Legal Issues: Reining in Patent Trolls: Congress Tries Again

Information Today, Volume 32, Issue 3, April 2015

3 Pages Posted: 5 May 2017

Date Written: April 1, 2015

Abstract

Recall from your high school civics class that any Congressional bill that has not been enacted into law at the end of the two-year Congressional session is said to have “died.” What your civics class may or may not have said, is that for some legislative proposals, it is very common for bills to be reintroduced in the next Congress, to either build on the work that already took place, or to get a new lease on life in the changed political climate that often accompanies a new session of Congress.

Such is the case with the Innovation Act, a patent reform proposal first introduced in 2013 in the House of Representatives that died at the end of 2014 and has just been re-introduced into the new Congress (Introduced as H.R 9). The proposal was and remains a response to the perceived problem of “patent trolls”, persons or companies who buy up patents and then target enterprises and entrepreneurs who work in the same area of the patent and charge them with patent infringement. The classic and most pejorative patent troll business model is not the legitimate exploitation of the patent for innovation, but the generation of revenue through lawsuits, lawsuit settlements, or licensing fees under threat of a lawsuit.

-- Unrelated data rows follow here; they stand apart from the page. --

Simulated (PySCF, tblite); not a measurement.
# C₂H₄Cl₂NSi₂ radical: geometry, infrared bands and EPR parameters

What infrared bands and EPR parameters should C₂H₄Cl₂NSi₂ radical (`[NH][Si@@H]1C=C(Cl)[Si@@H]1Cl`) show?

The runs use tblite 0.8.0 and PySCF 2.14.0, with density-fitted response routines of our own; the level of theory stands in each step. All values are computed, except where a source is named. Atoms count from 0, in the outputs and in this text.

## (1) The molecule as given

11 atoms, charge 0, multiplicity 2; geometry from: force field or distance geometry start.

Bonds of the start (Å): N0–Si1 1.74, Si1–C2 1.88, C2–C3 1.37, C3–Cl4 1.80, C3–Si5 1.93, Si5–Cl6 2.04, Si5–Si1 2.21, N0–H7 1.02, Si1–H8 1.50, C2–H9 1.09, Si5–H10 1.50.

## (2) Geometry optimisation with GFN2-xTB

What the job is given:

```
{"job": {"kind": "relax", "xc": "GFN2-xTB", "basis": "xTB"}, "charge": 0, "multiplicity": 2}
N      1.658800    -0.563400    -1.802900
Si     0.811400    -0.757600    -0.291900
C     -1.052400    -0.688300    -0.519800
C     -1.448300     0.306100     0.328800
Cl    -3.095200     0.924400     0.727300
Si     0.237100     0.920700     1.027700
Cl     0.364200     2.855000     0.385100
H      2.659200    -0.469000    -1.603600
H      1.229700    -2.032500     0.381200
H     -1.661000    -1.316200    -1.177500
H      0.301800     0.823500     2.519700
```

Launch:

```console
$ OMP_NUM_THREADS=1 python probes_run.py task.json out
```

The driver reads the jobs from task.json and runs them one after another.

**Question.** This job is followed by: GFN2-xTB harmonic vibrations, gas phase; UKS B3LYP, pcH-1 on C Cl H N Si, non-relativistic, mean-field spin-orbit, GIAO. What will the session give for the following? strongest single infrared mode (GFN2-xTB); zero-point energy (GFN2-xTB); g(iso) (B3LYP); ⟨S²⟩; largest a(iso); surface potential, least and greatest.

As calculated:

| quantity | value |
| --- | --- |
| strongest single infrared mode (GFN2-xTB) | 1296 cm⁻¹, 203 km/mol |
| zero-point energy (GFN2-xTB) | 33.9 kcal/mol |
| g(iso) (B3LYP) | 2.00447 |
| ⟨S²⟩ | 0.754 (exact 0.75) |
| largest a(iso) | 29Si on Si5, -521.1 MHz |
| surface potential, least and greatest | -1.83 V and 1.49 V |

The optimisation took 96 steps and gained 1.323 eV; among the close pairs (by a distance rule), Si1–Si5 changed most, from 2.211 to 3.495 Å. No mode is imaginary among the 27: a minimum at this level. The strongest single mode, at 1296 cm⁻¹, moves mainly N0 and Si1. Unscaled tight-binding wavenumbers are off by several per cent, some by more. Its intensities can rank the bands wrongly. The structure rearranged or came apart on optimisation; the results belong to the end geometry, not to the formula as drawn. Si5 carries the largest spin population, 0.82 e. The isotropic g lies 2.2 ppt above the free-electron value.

Keywords: Patent, Patent Reform, Patent Trolls, Innovation Act

Suggested Citation

Pike, George H., Legal Issues: Reining in Patent Trolls: Congress Tries Again (April 1, 2015). Information Today, Volume 32, Issue 3, April 2015, Available at SSRN: https://ssrn.com/abstract=2963235 or http://dx.doi.org/10.2139/ssrn.2963235

George H. Pike (Contact Author)

Northwestern University Pritzker School of Law ( email )

375 E. Chicago Ave
Chicago, IL 60611
United States
312-503-0295 (Phone)
312-503-9230 (Fax)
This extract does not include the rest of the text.